Cannes 2010. Impossible Story: "Film Socialism" (Jean-Luc Godard, Switzerland)

Daniel Kasman

Cannes 2010

I have admit it up front: I only speak English (which is something of an embarrassment in Cannes, where just about every non-American speaks at least their own language and English).  This leads into my second admission: I only speak English and I want to talk about Jean-Luc Godard’s new video feature, Film Socialisme, a work of cinema mostly in French, German, and Russian spoken languages (and including many more), but experimentally subtitled in English in incomplete, “inaccurate” keywords graphically placed on the bottom of the frame in distinctive spacing that combines some words and leaves others far apart.  The subtitles emphasize what is obvious to an English speaker, and even more obvious to one who only speaks that language: what is missing and left out, what is picked up by the ear but not the eye, and by the eye but not the ear.  I saw a different film than many of the people sitting in the theater next to me, and will see another one yet again when the soundtrack is subtitled, challenging me to follow the sounds, their precise words, and, on top of that, Godard’s humorously sparring linguistic-graphic collage he included with the film in Cannes.  That challenging collage gives but a petite helping hand to grounding the ambitious imagery of the incredible film.

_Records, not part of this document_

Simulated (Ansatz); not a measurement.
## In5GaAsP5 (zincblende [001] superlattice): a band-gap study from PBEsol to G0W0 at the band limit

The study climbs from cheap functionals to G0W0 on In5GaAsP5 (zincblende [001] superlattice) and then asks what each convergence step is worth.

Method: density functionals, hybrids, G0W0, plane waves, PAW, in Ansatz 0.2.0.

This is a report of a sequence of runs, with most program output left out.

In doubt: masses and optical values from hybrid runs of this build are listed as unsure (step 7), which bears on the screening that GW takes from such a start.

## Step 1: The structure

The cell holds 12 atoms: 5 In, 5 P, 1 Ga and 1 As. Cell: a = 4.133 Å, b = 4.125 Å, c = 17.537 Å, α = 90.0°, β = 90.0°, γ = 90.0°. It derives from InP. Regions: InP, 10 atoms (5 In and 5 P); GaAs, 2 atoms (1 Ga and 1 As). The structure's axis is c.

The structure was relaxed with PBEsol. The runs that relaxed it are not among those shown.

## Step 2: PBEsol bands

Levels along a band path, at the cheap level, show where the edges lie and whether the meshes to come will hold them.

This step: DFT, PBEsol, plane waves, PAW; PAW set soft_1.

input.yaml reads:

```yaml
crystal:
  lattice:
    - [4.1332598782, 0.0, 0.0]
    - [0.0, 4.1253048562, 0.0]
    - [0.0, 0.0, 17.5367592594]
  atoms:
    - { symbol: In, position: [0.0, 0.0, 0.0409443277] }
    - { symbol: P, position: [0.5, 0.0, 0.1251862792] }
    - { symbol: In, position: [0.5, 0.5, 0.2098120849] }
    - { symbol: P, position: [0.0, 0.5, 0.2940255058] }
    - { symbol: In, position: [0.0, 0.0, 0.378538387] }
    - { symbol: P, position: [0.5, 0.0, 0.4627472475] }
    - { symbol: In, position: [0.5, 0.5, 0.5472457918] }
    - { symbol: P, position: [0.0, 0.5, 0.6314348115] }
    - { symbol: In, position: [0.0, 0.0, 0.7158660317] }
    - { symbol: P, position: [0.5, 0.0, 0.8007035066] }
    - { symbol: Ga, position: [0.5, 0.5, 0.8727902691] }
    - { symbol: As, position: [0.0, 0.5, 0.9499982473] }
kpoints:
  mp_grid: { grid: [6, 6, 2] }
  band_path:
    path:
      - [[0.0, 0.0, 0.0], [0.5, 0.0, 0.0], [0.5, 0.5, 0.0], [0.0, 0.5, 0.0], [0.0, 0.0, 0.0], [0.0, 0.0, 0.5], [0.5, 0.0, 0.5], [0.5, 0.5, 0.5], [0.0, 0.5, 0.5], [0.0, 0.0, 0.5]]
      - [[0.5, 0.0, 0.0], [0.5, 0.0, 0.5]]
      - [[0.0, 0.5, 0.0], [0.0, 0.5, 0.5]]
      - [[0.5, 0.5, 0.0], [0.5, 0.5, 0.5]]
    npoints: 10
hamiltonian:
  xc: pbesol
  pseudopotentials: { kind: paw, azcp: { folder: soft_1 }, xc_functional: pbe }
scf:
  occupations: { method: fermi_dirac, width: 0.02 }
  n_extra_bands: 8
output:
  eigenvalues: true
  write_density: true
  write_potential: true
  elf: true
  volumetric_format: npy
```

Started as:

Like Godard’s last feature, Notre musique, the entirely digital Film Socialisme is divided into three parts.  The first is like nothing I’ve ever seen.  Taking place on a Mediterranean cruise ship on which it seems Godard gave a variety of video cameras to his cast to shoot around the boat, ranging in quality from the HD the director himself is clearly shooting in all the way down to something that looks like cell phone camera footage, this section colorfully evokes the captivatingly messy digital panoply of David Lynch’s INLAND EMPIRE.  Like the abrasive, beautiful sound mix, which juxtaposes gorgeous musical excerpts with the abrupt dropping and interrupting of audio elements coming from the left and right speakers, Socialisme’s first part is a dense layer cake of imagery.  It flattens deck upon deck of the ship as we descend and raise, like traveling through the ship in a glass elevator, from the crisp, silhouetted musings of wayward travelers on the top to the canted, Sternberg-by-way-of-Scorsese golden, dripping opulence of the onboard casino, and, on the bottom, the delirious, crunchy raw footage of the boat’s nightclub.  As raw as Notre musique’s opening stock footage montage of hell but infinitely more jumbled, organic, failing, ineloquent, shocking and banal, it is one of the strangest, most free and most beguiling collages of imagery and sound cinema has yet produced, and one produced, like INLAND EMPIRE, entirely by the force of digital cinema.  The wind on the deck of the ship roars like static gravel into the cheap camera mikes, and passing glances of vague characters are seen—a photographer, a wealthy banker traveling with his niece, a brother and sister—as this boat, with its nearly anonymous, self-circulating souls (without being shot on film they hardly seem bodies), seems to go nowhere, do nothing but drift on a radiant, undulating ocean.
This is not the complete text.